[Public] Enhancing ReadDocumentAdvanced to Detect Dotted Border Tables in IronOCR

Summary

IronOCR's powerful ReadDocumentAdvanced method is specialized in extracting data from tables in documents. However, a known limitation has been its inability to detect tables with non-solid borders, particularly those using dotted or dashed lines (e.g., border: 1px dotted black). Though the texts may be able to be extracted, but to access table data in each cell will need IronOCR to be able to detect the table object first.

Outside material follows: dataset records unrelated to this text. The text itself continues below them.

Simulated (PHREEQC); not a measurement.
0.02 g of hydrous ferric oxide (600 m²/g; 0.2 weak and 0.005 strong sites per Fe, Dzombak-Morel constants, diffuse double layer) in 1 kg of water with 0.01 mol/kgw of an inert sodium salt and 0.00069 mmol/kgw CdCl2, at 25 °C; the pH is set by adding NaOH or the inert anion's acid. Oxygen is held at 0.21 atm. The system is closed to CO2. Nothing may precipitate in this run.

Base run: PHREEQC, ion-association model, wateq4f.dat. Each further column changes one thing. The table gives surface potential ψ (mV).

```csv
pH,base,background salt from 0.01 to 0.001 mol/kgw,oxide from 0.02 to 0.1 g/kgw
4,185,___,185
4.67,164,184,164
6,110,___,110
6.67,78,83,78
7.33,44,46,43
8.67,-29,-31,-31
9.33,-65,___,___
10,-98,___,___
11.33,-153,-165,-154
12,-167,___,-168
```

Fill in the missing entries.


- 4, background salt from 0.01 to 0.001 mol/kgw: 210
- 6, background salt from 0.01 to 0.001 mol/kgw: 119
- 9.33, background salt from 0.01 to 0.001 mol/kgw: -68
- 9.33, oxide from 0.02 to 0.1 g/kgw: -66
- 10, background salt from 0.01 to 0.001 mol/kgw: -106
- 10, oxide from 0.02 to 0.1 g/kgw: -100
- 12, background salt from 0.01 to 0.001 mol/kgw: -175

This article outlines an enhancement to address this limitation and possible workaround for extracting data from a dotted table.

Background

Modern PDFs and scanned documents often use varied border styles to format tables — from solid to dotted or dashed lines. While IronOCR has performed well in detecting solid-bordered tables, however, it will throw exception when trying to access a data on a simple sample input as below

Unhandled exception. System.InvalidOperationException: Sequence contains no elements

Sample input

This is due to the method inability to detect dotted line tables in a document

Workaround

The workaround below helps in:

making the dotted or dashed borders of a table to be solid internally
Detecting Table objects in the structured output

One effective technique involves applying a Dilate() filter before processing. This pre-processing step merges the gaps between the dots in the border, allowing the OCR engine to treat dotted borders as continuous lines — effectively converting visual dotted lines into solid contours.

Example Code:

var ocr = new IronTesseract();

ocr.Configuration.ReadDataTables = true;

var input = new OcrInput();

input.Load("image-20250408-144240.png");

input.Dilate();

input.SaveAsImages("export.png", AnyBitmap.ImageFormat.Png);

var res = ocr.ReadDocumentAdvanced(input);

Console.WriteLine(res.Tables.First().CellInfos.First().CellText);

The image below is the output of the image after Dilate() filter is applied.

export.png_0

This small adjustment significantly enhances IronOCR’s ability to extract full tables, even when unconventional border styles are used.